The Core Concept
On July 20, 2018, a new industry group called Bitcoin Optech officially launched with a singular mission: to bridge the communication gap between Bitcoin’s open-source developers and the companies building products on top of the network. Announced by developers John Newbery and James O’Beirne of Chaincode Labs, alongside former Google product manager Steve Lee, Optech represents a coordinated effort to accelerate the adoption of Bitcoin scaling solutions that already exist but remain underutilized.
The timing is deliberate. Bitcoin is trading at roughly $7,470 after posting a 17% weekly gain, its strongest rally in months. Network congestion has eased since the feverish peaks of late 2017, but the underlying scaling challenges remain unsolved. Segregated Witness, activated months earlier, still hasn’t been adopted by all wallets and service providers. Transaction batching is inconsistently implemented across exchanges. Fee estimation algorithms vary wildly. Optech steps into this void.
With seed funding from Xapo CEO Wences Casares and institutional investor John Pfeffer, Optech isn’t building new technology — it’s building the social and operational infrastructure to make existing technology work better. The group charges a $5,000 annual membership fee, though Newbery emphasizes that engagement, not revenue, is the goal.
How It Works Under the Hood
Bitcoin Optech operates through three primary channels: workshops, a weekly newsletter, and an online community forum. The approach is deceptively simple — bring engineers from exchanges, wallet providers, and payment processors into the same room as Bitcoin Core contributors and hash out practical implementation challenges.
The first workshop, held earlier this week in San Francisco, drew 17 engineers representing six prominent Bitcoin companies in the Bay Area. These aren’t marketing events or conference panels — they’re technical working sessions focused on concrete problems: why SegWit adoption is lagging, how to implement transaction batching without breaking user experience, and what improved fee estimation actually looks like in production.
Before launching, Newbery, O’Beirne, and Lee conducted what amounts to a listening tour, visiting roughly 20 Bitcoin companies in San Francisco and New York. They quizzed engineering teams about their Bitcoin pain points, cataloged which scaling technologies were in use, and gauged willingness to collaborate. The positive response they received confirmed that the industry was ready for this kind of coordination.

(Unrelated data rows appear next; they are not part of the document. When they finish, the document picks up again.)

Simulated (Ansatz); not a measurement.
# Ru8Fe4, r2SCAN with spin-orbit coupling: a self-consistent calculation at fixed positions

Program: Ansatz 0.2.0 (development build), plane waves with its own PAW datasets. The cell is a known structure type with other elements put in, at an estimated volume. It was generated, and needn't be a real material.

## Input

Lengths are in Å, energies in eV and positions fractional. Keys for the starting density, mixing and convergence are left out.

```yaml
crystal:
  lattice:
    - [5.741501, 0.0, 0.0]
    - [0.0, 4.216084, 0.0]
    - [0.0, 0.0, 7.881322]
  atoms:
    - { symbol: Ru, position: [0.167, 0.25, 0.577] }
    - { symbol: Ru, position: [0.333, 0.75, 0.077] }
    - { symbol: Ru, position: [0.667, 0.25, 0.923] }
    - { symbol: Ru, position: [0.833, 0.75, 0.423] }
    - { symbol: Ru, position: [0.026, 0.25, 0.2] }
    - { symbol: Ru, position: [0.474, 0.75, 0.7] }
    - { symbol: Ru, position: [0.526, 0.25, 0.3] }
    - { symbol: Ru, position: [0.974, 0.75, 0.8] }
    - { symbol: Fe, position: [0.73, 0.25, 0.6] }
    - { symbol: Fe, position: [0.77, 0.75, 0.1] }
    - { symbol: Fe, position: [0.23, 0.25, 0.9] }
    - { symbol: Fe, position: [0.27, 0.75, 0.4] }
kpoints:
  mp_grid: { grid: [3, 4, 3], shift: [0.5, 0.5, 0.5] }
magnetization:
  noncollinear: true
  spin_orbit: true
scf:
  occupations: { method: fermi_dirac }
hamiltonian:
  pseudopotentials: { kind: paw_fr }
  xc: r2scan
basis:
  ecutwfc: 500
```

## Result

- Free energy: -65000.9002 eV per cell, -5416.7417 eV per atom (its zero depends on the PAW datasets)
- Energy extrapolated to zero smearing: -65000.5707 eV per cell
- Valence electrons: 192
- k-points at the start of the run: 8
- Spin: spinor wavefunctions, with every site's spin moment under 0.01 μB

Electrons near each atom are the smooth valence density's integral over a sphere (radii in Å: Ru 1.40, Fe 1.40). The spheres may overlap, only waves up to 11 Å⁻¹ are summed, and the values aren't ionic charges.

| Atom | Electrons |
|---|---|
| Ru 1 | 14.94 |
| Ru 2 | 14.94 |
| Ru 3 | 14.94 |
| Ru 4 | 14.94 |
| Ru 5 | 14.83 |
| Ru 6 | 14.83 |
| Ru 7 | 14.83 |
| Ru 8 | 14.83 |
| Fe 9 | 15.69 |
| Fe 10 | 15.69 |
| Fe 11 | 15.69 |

The newsletter, already four issues deep by launch day, serves as a distributed knowledge base — documenting best practices, surfacing implementation tips, and tracking adoption metrics across the ecosystem. It functions as both an educational resource and a subtle accountability mechanism.
Real-World Applications
The early sign-ups are telling. Coinbase, the largest US-based cryptocurrency exchange, was among the first to join. “We’re excited to work with Optech on the effort to scale and improve bitcoin,” said Brock Miller, Coinbase’s lead Bitcoin engineer. “By collaborating with leading engineers in this space, we’ll be able to achieve more than we could have by tackling these problems alone.”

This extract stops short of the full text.